SEALs Turned Authors: A Military Reading List

A former Navy SEAL is set to release a book about the mission to kill Osama bin Laden. But he's far from the first SEAL to tell all in print.

  • Share
  • Read Later
Penguin

Mark Owen isn’t his real name, but book publisher Penguin says its new author was a bona fide Navy SEAL. In fact, they say he was a member of SEAL Team 6, the special-forces group that carried out the raid in Pakistan that killed Osama bin Laden on May 2, 2011.

Penguin will release No Easy Day: The Firsthand Account of the Mission That Killed Osama bin Laden, co-written by Kevin Maurer, on Sept. 11. The company expects a major splash before the November election and holiday gift-buying season.

The real identity of the SEAL author will be kept quiet, even during a boisterous publicity effort on behalf of the book. The author will wear disguises and have his voice distorted to protect his identity, reports the New York Times. All the names of Navy SEAL members in the book have been changed for security reasons.

Within a day of the book’s announcement, Owen’s real identity was made public first by FOX News and then by the Associated Press, prompting the publisher to issue a statement saying that concern for the former SEAL’s safety was—and still is—the reason a pseudonym was used. The U.S. government, out of concern for other active SEALs that served with the author, would not confirm the author’s identity, according to CNN.

(PHOTOS: Osama bin Laden’s Pakistan Hideout)
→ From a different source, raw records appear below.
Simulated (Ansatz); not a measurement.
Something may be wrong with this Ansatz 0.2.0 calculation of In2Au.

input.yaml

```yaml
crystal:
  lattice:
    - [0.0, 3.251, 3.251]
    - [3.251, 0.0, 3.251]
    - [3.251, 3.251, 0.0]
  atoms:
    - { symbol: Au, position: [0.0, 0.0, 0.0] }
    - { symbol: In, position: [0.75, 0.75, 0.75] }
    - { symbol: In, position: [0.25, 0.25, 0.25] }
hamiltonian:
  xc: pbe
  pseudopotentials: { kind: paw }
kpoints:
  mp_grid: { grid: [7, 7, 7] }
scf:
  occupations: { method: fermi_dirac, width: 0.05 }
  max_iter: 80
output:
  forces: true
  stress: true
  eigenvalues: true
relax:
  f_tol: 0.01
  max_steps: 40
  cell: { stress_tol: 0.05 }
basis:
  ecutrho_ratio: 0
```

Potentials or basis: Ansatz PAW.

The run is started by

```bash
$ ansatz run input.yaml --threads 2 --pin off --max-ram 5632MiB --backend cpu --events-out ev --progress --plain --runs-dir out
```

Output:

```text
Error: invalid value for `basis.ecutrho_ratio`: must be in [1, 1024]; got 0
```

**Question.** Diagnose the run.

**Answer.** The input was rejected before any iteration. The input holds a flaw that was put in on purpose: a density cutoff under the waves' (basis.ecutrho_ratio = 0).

But the anonymous author isn’t the first to tell his story of the SEALs, or even the bin Laden raid. Here’s a few other examples of stories from former SEALs willing to put their real names on the jacket cover:

SEAL Target Geronimo: The Inside Story of the Mission to Kill Osama bin Laden (November 2011) — Former Navy SEAL Chuck Pfarrer uses his status as a former SEAL to gain access to members of the team that carried out the raid on bin Laden to tell the story of Operation Neptune Spear. The U.S. military has called his account inaccurate, but he adamantly stands by his retelling. Pfarrer is also the author of the 2004 book Warrior Soul: The Memoir of a Navy SEAL.

SEAL Team Six: Memoirs of an Elite Navy SEAL Sniper (April 2012) — Former SEAL Howard E. Wasdin takes readers fro training to combat in Operation Desert Storm as a member of SEAL Team 2 before chronicling his rise into Team 6, where he tells the story of the Battle of Mogadishu.

Inside SEAL Team Six: My Life and Missions with America’s Elite Warriors (December 2011) — Don Mann was a Seal Team 6 member for over eight years and a SEAL for 17 years. His book looks at the toughness required to train and carry out the secret missions, including Mann’s first-hand responsibility in helping train the group that carried out the bin Laden raid.

Lone Survivor: The Eyewitness Account of Operation Redwing and the Lost Heroes of Seal Team 10 (May 2009) — Marcus Luttrell, a former SEAL, gives a narrative of a battle in the mountainous Afghanistan-Pakistan border region—a battle where he was the only SEAL who made it out alive.

Service: A Navy SEAL at War (May 2012) — Navy SEAL Marcus Luttrell, of Team 5, tells his story of battlefields in Afghanistan and Iraq while giving a tribute to the SEAL brotherhood.

The Warrior Elite: The Forging of SEAL Class 228 (January 2003) — Former SEAL Dick Couch takes readers through the process that “transforms young men into warriors” as part of the legendary SEAL training.

The Red Circle: My Life in the Navy SEAL Sniper Corps and How I Trained America’s Deadliest Marksmen (April 2012) — The title says it all here. Navy SEAL sniper head instructor Brandon Webb writes about training SEALs, mixed in with his own war stories.

For those looking for a big-screen version of the bin Laden raid, Kathryn Bigelow and Mark Boal will release Zero Dark Thirty, a movie about the event, in December.